In "The Dying and the Dead" #2 by Jonathan Hickman and Ryan Bodenheim, the Colonel is back in the saddle. Even more obviously than in the debut issue, Hickman's plotting follows the traditional shape of a quest, while the look and feel of the characters and the setting are a combination of a western crossed with the occult. This is the type of genre fusion that Hickman is adept at, since his series "East of West" also mixes up a Wild West attitude with a tech-imbued mythology. The furniture and window-dressings here are globe-spanning and supernatural, but the walk and talk are all Western.

The first issue established the epic scope and stakes, a MacGuffin called the Bah al'Sharur and the hero's cliched motivation. The second issue is completely taken up with collecting the supporting cast of the Colonel's posse before the quest begins in earnest. Predictably, retrieval takes persuasion of various kinds for each addition to the cast.
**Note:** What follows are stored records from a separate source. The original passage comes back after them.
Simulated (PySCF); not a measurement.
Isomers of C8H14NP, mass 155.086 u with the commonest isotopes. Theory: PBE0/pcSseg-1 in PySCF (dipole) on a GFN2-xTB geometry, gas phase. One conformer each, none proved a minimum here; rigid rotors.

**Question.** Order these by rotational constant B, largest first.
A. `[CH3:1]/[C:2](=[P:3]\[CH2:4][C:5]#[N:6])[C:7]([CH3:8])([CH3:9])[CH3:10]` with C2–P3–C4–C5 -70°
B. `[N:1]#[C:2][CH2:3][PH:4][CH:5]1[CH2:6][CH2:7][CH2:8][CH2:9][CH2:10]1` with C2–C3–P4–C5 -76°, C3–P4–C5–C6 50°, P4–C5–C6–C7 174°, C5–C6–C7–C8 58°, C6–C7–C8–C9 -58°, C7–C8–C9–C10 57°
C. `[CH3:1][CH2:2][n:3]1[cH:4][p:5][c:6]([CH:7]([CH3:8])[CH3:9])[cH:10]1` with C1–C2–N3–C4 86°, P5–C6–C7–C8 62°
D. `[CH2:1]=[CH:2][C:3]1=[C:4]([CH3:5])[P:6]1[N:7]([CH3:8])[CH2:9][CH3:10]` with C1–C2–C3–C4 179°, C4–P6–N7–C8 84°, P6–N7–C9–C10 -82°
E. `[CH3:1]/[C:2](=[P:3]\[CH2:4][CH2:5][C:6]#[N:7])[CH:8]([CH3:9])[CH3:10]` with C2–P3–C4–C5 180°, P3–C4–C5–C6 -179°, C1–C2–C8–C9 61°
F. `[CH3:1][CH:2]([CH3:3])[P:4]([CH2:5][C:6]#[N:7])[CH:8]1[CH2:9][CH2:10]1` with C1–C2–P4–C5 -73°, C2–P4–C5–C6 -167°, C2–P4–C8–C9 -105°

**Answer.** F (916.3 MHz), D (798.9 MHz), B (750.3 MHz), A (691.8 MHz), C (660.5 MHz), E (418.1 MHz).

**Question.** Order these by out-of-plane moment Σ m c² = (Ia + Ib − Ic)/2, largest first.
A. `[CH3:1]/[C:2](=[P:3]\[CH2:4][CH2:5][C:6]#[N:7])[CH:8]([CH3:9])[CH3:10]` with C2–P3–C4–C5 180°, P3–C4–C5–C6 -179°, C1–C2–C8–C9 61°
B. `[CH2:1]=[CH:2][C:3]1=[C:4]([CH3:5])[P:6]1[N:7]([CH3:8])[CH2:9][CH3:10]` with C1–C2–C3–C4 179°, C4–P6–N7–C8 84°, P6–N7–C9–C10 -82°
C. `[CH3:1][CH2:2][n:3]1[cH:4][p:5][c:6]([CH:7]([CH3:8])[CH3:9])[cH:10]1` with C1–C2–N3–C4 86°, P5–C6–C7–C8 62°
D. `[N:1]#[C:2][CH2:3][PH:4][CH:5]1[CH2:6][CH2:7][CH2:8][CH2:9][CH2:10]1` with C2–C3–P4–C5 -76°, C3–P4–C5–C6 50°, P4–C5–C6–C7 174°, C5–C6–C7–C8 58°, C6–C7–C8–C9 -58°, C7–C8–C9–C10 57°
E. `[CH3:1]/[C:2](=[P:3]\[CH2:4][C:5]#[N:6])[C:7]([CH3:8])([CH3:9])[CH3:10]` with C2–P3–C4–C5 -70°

Doyle Beller, Everette Moss, Phineas Fairfax and Martin Shepard all make memorable entrances. The team assembly follows the usual trajectory, including a prison breakout. The first few scenes introduce Doyle, and Hickman's characterization and storytelling technique are particularly fine here. He drops the reader in the middle of the action as an observer and lets Doyle's position as a tactful, well-liked leader become obvious through the conversations and action.

Hickman has chosen to make all the major human characters elderly men. This makes "The Dying and the Dead" different from most quest narratives, which tend to favor the young. In retirement home scenes, Hickman strives to take his characters' age seriously, showing that Doyle is subject to the same institutional loss of freedom and accumulated indignities as any other elderly resident. Right now, geriatric care and end-of-life discussions are a hot topic in the news, fiction and nonfiction, so it's nice to see these realistic touches, especially if Hickman can keep them coming.

Hickman and Bodenheim's comic timing and panel composition are superb. Bodenheim's introductory shots of Truman, the "muscle" among the residents, are hilarious. Unfortunately, Hickman goes too far by making one of the nurses thuggish and sadistic. No doubt such people exist, but the evil monologue is over-the-top. A cardboard villain makes the whole situation less believable. Despite how Doyle is apparently trying to run a drug ring, he's immediately sympathetic, so the contrast was overkill. The nurse is presented just to be knocked down shortly after. That said, the one-on-one knockdown scene is wonderfully satisfying. Bodenheim has great skill with movement and Doyle's figure, stiff from age, becomes fluid as he goes into butt-kicking mode.

Other introductions go equally well. Everette's dialogue steals the show with its good humor, diction and the rhythms of his speech. Martin's post-breakout reflections are eloquent, and his final line of "I was a ghost" is beautifully resonant with Hickman's larger themes about living and dying. Character development is still weak for the people of the City, so the final scene of "The Dying and the Dead" #2 gets its power from Bodenheim's visual tableau. Garland's pale palette reinforces the narrative themes but, at this point, the visual effect may work against reader immersion.

The plot doesn't stray far from the well-worn path of Wild West gunslingers with hearts of gold and nerves of steel, so the narrative tension rests on Hickman's dialogue and Bodenheim's facial expressions, but those are more than sufficient. The characters have enough presence and the conservations have enough snap that "The Dying and the Dead" is well worth reading despite the lack of surprises in its shape and direction.